The curious case of hyphens
So today I was working on a simple search functionality for an application. The job was simple. Given an article and a set of company names, look if the article contains any of the names. If it does, then report a match, otherwise move to the next article. Pretty simple, right?
There I encountered an article containing the following sentence
XXXXXXX Corp. (“XXXXXX”; TSX‐V: XXX) today reported initial
results ...... (rest of the article)
Names are masked to protect IP (anyways they are irrelevant here).

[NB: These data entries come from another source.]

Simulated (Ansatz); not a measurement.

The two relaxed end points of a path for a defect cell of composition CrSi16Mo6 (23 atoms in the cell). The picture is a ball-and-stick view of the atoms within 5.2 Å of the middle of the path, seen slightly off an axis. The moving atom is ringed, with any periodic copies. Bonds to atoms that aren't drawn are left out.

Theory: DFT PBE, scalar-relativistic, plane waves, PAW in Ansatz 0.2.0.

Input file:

The interesting thing was, TSX‐V: XXX
was there in our wordlist, and still I wasn’t getting any matches. And it wasn’t that I was using any fancy method of searching. I was simply using Python’s
string.find('TSX-V: XXX')
method.
After several brute force attempts, I found out that the hyphen present in news article ‐
, is different from the normal hyphen -
present on our keyboard! (Now that I have typed these two hyphens independently, it is evident from their widths that both of them are different!)
The normal hyphen -
Unicode representation is U+002D, while the Unicode representation of ‐
is U+2010.
Similarly in python interpreter,
ord('-') # Normal hyphen
gives 45, while
ord('‐') # The one in the JNM article
gives 8208.
Well, half an hour wasted because news agencies apparently can’t use the common ASCII symbols! Anyways, hope it helps someone else :)